April 29, 2005 | By: Aimee Heald-Nielson
LEXINGTON, Ky.

In the late 1970s, farmers could go to a central location, perhaps their local University of Kentucky Cooperative Extension Service office, to get the latest agricultural information. Whether they wanted weather, futures prices or the most recent blue mold information, they were able to download files to a box hooked to a television and a phone. 

UK Agricultural Meteorologist Tom Priddy said back then 100 farmers in Todd and Shelby counties tested the system called the Green Thumb project. It was the first test in the United States to use computers to disseminate educational information to people where they live. Stanford University evaluated the project and gave it a “thumbs up” so to speak. 

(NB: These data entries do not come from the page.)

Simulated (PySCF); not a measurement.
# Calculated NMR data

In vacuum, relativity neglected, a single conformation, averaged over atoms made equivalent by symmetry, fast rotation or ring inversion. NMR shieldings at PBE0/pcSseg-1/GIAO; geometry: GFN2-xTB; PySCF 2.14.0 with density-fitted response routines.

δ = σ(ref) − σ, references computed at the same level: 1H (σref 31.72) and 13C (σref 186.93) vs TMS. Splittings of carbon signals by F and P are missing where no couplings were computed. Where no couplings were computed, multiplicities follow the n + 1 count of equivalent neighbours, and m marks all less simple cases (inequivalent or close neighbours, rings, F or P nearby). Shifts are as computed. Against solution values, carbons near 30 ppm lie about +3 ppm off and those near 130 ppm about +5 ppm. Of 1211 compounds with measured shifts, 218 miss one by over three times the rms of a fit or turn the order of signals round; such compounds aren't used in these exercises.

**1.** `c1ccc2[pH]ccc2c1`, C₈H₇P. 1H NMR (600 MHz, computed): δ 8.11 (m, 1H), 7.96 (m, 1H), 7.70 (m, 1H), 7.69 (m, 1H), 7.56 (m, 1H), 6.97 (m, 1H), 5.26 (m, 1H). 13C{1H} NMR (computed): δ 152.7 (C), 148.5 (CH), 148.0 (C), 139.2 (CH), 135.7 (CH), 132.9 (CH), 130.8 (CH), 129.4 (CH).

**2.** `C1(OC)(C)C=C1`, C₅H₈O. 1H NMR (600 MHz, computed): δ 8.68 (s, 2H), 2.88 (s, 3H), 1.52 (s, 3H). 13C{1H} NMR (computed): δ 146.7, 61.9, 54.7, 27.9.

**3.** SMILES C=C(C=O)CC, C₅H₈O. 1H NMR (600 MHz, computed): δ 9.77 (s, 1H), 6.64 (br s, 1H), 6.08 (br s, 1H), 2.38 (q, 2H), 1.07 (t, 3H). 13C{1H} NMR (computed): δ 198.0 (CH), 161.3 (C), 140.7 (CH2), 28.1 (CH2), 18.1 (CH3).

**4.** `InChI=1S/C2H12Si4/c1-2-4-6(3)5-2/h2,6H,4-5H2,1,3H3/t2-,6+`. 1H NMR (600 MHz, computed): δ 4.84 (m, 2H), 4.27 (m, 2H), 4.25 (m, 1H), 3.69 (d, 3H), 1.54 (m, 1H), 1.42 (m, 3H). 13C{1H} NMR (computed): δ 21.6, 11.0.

These days, farmers can get the same information in their own homes via personal computers or they can get the information right in the field on a web-accessible cell phone or personal digital assistant (PDA). Priddy believes pocket computers, as they are sometimes called, have opened an unlimited pathway into people’s everyday lives. That’s why the UK Ag Weather Center has created a cell phone and PDA-friendly Web site.

“When farmers are out in the field, they need to know what the agricultural weather situation is right then – especially the current radar,” he said. “They don’t have time to go home and check the television or the computer; they need weather on the fly. Now, they’ll be able to access our Web site no matter where they are.”

Those with web-accessible cell phones and PDAs can visit the UK Ag Weather Center’s Web site at http://wwwagwx.ca.uky.edu/pda.shtml. They can access the latest forecasts,
outlooks, observations, weather maps, and radar images – customizable by zip code.

“This is also a great tool for emergency managers and storm spotters,” Priddy said. “It allows them to look at the radar images while they are spotting storms.”

Farmers and storm spotters are not the only users of weather on cell phones and PDAs. Priddy said anyone traveling would benefit from having weather instantly available.

“When you’re traveling you can always listen for the latest weather conditions on the radio, but you’ll only hear weather from the area you are currently in,” he said. “You may hear regional information, but if you have a web-accessible cell phone you can get information for the area you are traveling through and the all the areas ahead of you. It really helps plan trips and vacations.”

Priddy said the weather center is committed to using the latest technology to deliver weather information to Kentuckians.

“The potential is unlimited here,” he said. “This is latest way to disseminate educational information from Land Grant universities to the people we serve.”